NOTE 10 - EARNINGS PER SHARE
The numerators and denominators of basic and diluted earnings per share
are as follows:
1998 1997
--------- ----------
Numerator - net income (loss) $ 152,900 $ (330,200)
=============== ================
Denominator - weighted average number of
shares outstanding (Note 11) 1,076,100 1,076,100
=============== ================
At September 30, 1998, the Company had no potential common shares that
would have had a dilutive effect.
NOTE 11 - STOCKHOLDERS' EQUITY
Common Stock
The Company has a single class of no par value common stock. Authorized
shares total ten million. At September 30, 1998, one share had been
issued to the Company's registered agent in connection with the
Company's incorporation on September 28, 1998. Subsequent to September
30, 1998, a total of 1,076,100 shares were issued. As discussed in Note
1, on December 11, 1998, all issued and outstanding shares were acquired
by SmartSources.com, Inc.
Redeemable Preferred Stock
Subsequent to September 30, 1998, the Board of Directors authorized the
creation of 100,000 shares of $0.01 par value redeemable preferred
stock. The preferred stock is redeemable by the Company at the
discretion of the Board of Directors at a redemption value equal to an
agreed upon fair value of the consideration received by the Company for
shares at the date of issuance. Upon thirty days notice, preferred
stockholders may require the Company to redeem their shares at the
redemption value. The preferred stock is ranked in priority to common
stock in the event of liquidation, dissolution, or winding up of the
affairs of the Company. It has no voting rights or rights to dividends.
<PAGE>
NOTE 12 - COMMITMENTS AND CONTINGENCIES
Operating Leases
In the course of business, the Company obtains the use of certain office
equipment under terms of operating lease agreements. Future minimum
lease payments are as follows:
Year Ending
September 30,
1999 $ 21,200
2000 20,000
2001 7,600
2002 2,600
---------
$ 51,400
---------
Intelli Trade leases its office under an annual renewable lease
currently requiring monthly payments of $3,200. Total lease payments
were $58,300 and $60,100 in 1998 and 1997, respectively.
Sale of Software Rights
As discussed in Note 8, during fiscal 1995 and 1996, the Company sold
all rights to its principal software product, ORIGIN, to Columbia
Diversified Software Limited Partnership ("Columbia"). The sale
transactions were structured to take advantage of certain Canadian tax
laws designed to provide tax incentives to investors in software
applications. In connection with the sale, the Company obtained an
appraisal of the value of ORIGIN from an independent third-party to help
determine the sales price to Columbia.
Revenue Canada is currently reviewing the valuation of ORIGIN. In the
event a lower value is placed on the software, the possibility exists
that Revenue Canada may question the amount of the tax benefits claimed
by Columbia and its investors. Under the agreements, the Company is not
required to indemnify the Partnership or its investors in the event of a
denial of the benefits claimed.
As discussed also in Note 8, certain provisions in the sale agreements
specify the allocation of cash flows from sales of ORIGIN. By mutual
agreement, the Company and Columbia agreed not to adhere strictly to
these provisions. Subsequent to September 30, 1998, the Company's
subsidiary, Origin Software Corporation, was in the process of
negotiating to repurchase the rights to the software product and obtain
release from any contingent liabilities related to the original sale.

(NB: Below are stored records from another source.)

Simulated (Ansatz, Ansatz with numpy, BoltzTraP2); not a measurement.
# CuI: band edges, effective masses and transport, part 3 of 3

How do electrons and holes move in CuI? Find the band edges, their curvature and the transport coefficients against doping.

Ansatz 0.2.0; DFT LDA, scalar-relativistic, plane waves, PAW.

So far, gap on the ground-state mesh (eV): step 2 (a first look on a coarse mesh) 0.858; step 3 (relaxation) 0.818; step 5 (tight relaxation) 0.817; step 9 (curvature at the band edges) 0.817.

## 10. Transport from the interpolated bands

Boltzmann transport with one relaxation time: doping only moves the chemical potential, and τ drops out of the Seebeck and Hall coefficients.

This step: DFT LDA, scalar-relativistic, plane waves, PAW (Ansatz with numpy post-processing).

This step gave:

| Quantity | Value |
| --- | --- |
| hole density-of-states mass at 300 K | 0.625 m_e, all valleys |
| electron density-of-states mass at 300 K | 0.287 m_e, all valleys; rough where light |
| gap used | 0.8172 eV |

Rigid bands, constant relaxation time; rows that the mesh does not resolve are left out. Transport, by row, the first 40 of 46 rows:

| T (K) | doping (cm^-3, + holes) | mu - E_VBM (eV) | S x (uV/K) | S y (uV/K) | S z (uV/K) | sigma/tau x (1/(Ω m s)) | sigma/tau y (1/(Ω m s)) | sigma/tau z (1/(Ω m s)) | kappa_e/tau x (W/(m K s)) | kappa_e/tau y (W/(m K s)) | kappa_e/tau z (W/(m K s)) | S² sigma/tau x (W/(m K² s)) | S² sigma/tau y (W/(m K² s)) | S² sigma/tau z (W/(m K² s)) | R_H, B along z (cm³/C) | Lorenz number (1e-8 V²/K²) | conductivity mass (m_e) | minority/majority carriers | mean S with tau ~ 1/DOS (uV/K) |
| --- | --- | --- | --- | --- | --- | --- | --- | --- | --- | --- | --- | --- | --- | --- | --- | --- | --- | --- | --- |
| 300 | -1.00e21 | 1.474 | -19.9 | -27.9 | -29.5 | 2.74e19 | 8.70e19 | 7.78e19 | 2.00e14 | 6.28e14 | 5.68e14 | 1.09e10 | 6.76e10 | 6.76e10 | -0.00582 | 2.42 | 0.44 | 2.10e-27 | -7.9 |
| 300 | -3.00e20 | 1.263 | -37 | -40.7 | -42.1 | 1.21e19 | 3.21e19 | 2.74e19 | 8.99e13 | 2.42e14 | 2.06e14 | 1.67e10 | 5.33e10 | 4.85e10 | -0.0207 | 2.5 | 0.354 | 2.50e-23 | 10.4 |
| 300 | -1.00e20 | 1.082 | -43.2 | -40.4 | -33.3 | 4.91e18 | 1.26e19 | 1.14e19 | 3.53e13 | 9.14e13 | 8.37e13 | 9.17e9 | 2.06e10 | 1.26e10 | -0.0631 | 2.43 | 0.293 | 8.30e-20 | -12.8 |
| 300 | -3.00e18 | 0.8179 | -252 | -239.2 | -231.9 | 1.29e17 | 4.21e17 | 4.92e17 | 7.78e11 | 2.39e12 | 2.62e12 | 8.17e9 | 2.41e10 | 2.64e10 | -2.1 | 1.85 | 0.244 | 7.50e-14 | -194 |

Cost Sharing and Royalty Agreement
During fiscal 1996, the Company entered into a technology and
applications development project agreement (the Project Agreement) with
a not-for-profit organization (the Organization) that serves to disburse
funds on behalf of the Canadian Minister of Industry. Funds are provided
as part of a cost sharing arrangement designed to facilitate development
of Canada's communications infrastructure. Under terms of the Project
Agreement, the Company is reimbursed for a portion of costs incurred to
develop advanced network technologies and applications. Funds committed
to the Company under this arrangement total $262,000. At September 30,
1998, approximately $189,200 of available funds had been received or
committed, including $15,200 due to the Company for holdbacks on
qualified claims pending completion of the development project. This
amount is included in accounts receivable in the accompanying balance
sheet.
In turn, the Company is obligated to pay a 3% royalty to the
Organization based on sales of any and all products whose development
was funded under the Project Agreement. Total royalties to be paid are
limited to the lesser of twice the amount of funding received or the
amount of royalties due during the period September 1997 through March
2001. At September 30, 1998, the project was not complete and management
is currently unable to assess the probable timing of completion or
estimate a range of the amount of future royalties that might ultimately
be due to the Organization.
<PAGE>
NOTE 12 - COMMITMENTS AND CONTINGENCIES (Continued)
Year 2000 Issue
The Company is currently reviewing its computer software programs and
hardware components to identify those areas, if any, that could be
affected by the Year 2000 issue. The Company is also reviewing how the
Year 2000 issue may impact the computer processing systems of its
customers, suppliers, banks and other outside parties. In connection
with this process, management is making an assessment of the potential
expense, if any, to be incurred to ensure all Company computer systems
are Year 2000 compliant.
Because of the unprecedented nature of the Year 2000 issue, its effects
and the success of related remediation efforts, if any are required,
will not be fully determinable until the year 2000 and thereafter.
NOTE 13 - RELATED PARTIES
The Company is affiliated through common ownership with the following
entities.
Tradespace Technologies Corporation (Tradespace)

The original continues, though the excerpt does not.